What Can We Learn From Sport That Can Help Us As Managers?
There are many ways in which we can refine and develop our managerial abilities – there are many lessons, and commonality, where sport and its constituent parts can help us to become more effective and efficient.
Firstly there are some striking similarities between management and sport which include;
- Some managers take the job seriously, others just play at it. (You probably know a few of those!).
- Are we just biding our time, doing just enough or are we an active participant in the managerial process?
- Is management just a mental process or are there some physical aspects to the job? Management by Walking about v. Desk Based email management?

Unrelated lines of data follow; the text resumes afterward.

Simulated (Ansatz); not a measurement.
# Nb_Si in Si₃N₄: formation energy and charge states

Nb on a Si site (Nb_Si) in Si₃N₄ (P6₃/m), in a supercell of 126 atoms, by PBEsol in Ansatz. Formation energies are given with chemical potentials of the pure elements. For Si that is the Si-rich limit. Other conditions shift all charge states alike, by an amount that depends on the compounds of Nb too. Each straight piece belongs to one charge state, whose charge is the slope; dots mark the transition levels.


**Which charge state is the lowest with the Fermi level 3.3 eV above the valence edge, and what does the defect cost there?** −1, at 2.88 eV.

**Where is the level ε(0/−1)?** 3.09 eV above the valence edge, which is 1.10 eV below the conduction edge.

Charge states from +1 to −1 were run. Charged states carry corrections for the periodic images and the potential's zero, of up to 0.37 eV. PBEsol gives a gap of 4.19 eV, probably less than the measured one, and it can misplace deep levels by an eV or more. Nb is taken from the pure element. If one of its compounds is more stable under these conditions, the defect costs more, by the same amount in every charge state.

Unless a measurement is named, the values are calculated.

- There is always the uncertainty of outcome to consider. Sport shows us that the most unusual outcomes do actually happen, they cannot be predicted, all the resources are available for success but, frustratingly, the results do not turn out how we wanted them to. Just like management!
Sport is very different to Play – there are principles and rules to follow. The managers that “play” at management do not follow such rules and avoid key principles – the LAISSEZ FAIRE MANAGER!
Done properly the “sport” of management has a common understanding of clear and consistent rules and here, results do matter. Like sport however judging the outcomes can be a challenge – are the results we are seeking an objective judgement (fastest goals scored/maximum outputs from the manufacturing process) or are they more subjective (the judge’s scorecards based on the performance seen/customer feedback in qualitative terms)?
As a final thought we can all recognise a number of celebrities that have made the successful transition from a sports background into the commercial world – Will Carling (Captain of the England Rugby Union team being one example running his own consultancy business)and . What unites these successful managers is that they have harnessed and used sporting disciplines and approaches and transplanted them into the management arena.
Perhaps taking note of applicants at interview and exploring their experiences of sport, even if just watching rather than playing, might give you a different perspective as to their abilities and drivers.